1) MSU resolved the cooling issue in the server room

2) 18th May, the core switch (Mellanox 2700) died from storage device issue. To recover, we used the new Dell S5232F switch to replace it. However afterwards, we see a lot of packets loss among different hosts, we had to connect all the other switches  and core service hosts directly to the new switch. It seems to be a spanning tree issue between the older Dell switches (OS can't be updated to OS10) and the new switch. We can't resolve this issue, especially we have planned to replace all switches in middle June. 

During this incident, we lost 3 dcache pools with 150TB data from an aging and no warranty MD3260 storage enclosure. (The vdisk failed, and could not be recovered  without technical support)We declared the lost files. 

One big challenge to recover is from vmware, one of the vmware node has trouble to boot into its system(due to network issue), we had to migrate the images from this host to the other 2 , and we are still working with the vmware support to bring this host back to the cluster.

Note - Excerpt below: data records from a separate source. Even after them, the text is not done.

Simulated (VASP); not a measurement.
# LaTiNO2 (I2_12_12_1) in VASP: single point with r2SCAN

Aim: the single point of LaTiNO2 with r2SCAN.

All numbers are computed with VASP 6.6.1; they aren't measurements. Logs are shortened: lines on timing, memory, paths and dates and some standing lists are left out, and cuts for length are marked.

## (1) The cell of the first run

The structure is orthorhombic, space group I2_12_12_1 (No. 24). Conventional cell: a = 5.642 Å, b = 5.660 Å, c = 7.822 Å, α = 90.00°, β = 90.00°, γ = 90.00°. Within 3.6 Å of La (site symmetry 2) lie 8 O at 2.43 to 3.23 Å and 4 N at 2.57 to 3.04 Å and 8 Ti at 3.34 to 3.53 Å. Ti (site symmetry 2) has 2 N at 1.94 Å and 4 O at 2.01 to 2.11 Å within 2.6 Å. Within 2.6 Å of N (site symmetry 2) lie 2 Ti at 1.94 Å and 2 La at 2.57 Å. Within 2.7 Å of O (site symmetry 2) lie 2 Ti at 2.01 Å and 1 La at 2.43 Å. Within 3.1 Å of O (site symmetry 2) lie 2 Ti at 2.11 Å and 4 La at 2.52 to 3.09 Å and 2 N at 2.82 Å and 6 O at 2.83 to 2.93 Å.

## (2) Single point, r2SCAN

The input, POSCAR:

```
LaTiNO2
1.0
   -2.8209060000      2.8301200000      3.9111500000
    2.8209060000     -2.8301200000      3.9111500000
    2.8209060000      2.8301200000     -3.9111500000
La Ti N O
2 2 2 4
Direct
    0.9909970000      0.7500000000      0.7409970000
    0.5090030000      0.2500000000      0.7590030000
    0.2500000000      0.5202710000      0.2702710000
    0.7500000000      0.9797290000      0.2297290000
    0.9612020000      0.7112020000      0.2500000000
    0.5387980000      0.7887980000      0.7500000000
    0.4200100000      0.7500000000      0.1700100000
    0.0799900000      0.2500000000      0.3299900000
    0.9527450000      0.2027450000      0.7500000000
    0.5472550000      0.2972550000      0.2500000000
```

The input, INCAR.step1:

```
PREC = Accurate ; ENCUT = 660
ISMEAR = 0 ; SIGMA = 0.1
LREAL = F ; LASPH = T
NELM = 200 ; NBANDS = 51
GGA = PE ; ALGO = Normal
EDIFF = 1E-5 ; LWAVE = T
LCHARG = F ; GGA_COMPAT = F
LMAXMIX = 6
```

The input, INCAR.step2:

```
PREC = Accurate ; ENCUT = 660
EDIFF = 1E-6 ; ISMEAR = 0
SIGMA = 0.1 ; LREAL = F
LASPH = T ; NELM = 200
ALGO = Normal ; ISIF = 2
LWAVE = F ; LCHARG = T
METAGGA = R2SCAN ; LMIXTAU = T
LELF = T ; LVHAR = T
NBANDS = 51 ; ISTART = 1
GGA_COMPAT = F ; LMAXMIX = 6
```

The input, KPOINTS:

This incident cause a downtime of 6 days.  We still have ~30 work nodes suffering from significant packet loss, but the job failure from ATLAS is low (~3%). More impact is on the Tier3 jobs. 

3) Had difficulties setting site downtime.  Didn't seem to match CERN and file access expectations.
Part of that was operator problem (Philippe) until he started using the proper OSG wiki info.
Part of that must be some missing topology entries (more services besides gridftp in SE?) or advertisement between OSG and CRIC.

 

[1]MSU CRAC problems: We replaced the control board of CRAC#2 as it was still operating but could no longer read its temperature sensors.
CRAC#2 was relying on CRAC#1 for control, thus being a potential single point of total failure if CRAC#1 ever stopped. This scenario was deemed too dangerous, even for the couple months we have left, thus we paid for a control board replacement.
Separately, CRAC#1 turned off one of its compressors last Sunday. That's a repeat of 1 month ago.
These concerns will disappear when we move to the MSU data center in June-July.